By Sarah Barr
Juvenile Justice Information Exchange
WASHINGTON — The next presidential administration should build on the momentum researchers, advocates and policymakers have created to close youth prisons, experts say.
They are hopeful a new report that lays out the case for investing in community-based alternatives to incarceration will be a valuable guidepost as the transition to a new administration begins after the election.
“Maybe having this teed up early on will make it a priority. They have a tremendous opportunity to be successful,” said Vincent Schiraldi, a co-author of the report and a senior research fellow at the Harvard Kennedy School’s Program in Criminal Justice.
The report released Friday at the Department of Justice highlights problems with incarceration for juveniles, including poor facility conditions, abuse scandals, stubborn recidivism rates and high costs.
Youth would be better served in a system that drastically limits the number of juveniles who are incarcerated, expands community- and family-based programming, and reinvests money in additional prevention and alternative strategies, the authors said.
While a small number of juveniles may need to be housed in secure confinement, those facilities should be reimagined as smaller and closer to juveniles’ homes, as well as better prepared to offer the rehabilitative programming that will put youth on a healthy path, they said.
“The time has come — in fact it’s way past time — to recognize the justice, the rightness and the inevitability of a simple idea: We need to and we can close every youth prison in America,” said Patrick McCarthy, president and CEO of The Annie E. Casey Foundation, who co-authored the report with Schiraldi and consultant Miriam Shark.
Youth detention policies generally are set at the local and state level, but the federal government offers guidance and regulation tied to funding for states that can help determine the direction of those policies.

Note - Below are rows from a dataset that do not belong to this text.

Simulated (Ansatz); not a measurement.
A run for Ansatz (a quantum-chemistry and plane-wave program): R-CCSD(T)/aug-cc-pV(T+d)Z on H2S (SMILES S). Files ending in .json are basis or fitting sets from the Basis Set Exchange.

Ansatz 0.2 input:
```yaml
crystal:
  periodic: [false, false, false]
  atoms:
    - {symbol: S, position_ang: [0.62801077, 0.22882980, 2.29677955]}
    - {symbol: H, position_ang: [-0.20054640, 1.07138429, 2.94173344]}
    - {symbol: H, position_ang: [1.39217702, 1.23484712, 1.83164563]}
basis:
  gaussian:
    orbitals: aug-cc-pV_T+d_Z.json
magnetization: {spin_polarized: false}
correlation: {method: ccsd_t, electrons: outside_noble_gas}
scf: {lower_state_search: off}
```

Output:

Liz Ryan, president and CEO of Youth First, a national advocacy group that campaigns to close youth prisons, said the report makes an “airtight” case for a community-based approach.
“I think the next administration could really take this and figure out how to invest in states and help them to close youth prisons,” she said.
Karol Mason, assistant attorney general for the Justice Department’s Office of Justice Programs, urged reformers to continue pushing federal officials to support overhauling the juvenile justice system. Relentless advocacy does make a difference, she said.
“No matter who has my seat, you need to be demanding things from him or her,” she said.
Schiraldi and McCarthy said the field is at a key moment. The number of juveniles in custody has declined significantly, the science of adolescent development that supports a new system has wide support among policymakers and lawmakers, and there’s a body of evidence about what works best for young people.
“Now is not the time for half-measures. We don’t know when there will be a similar scientific, political and policy alignment,” Schiraldi said.
As cities, states and the federal government decide if and how to enact policy changes, young people and families who have had contact with the system must be part of coming up with a new system, said Tracey Wells-Huggins, associate director of Justice for Families.
It’s not enough to invite families to one conversation or meeting, she said. Engagement is a constant, evolving process that requires all participants to acknowledge families are a valuable part of their children’s lives and do have skills and resources to help them, she said.
“Families and youth are the experts on their own experiences, on their own lives and on the plans for their success. We can’t define that,” she said.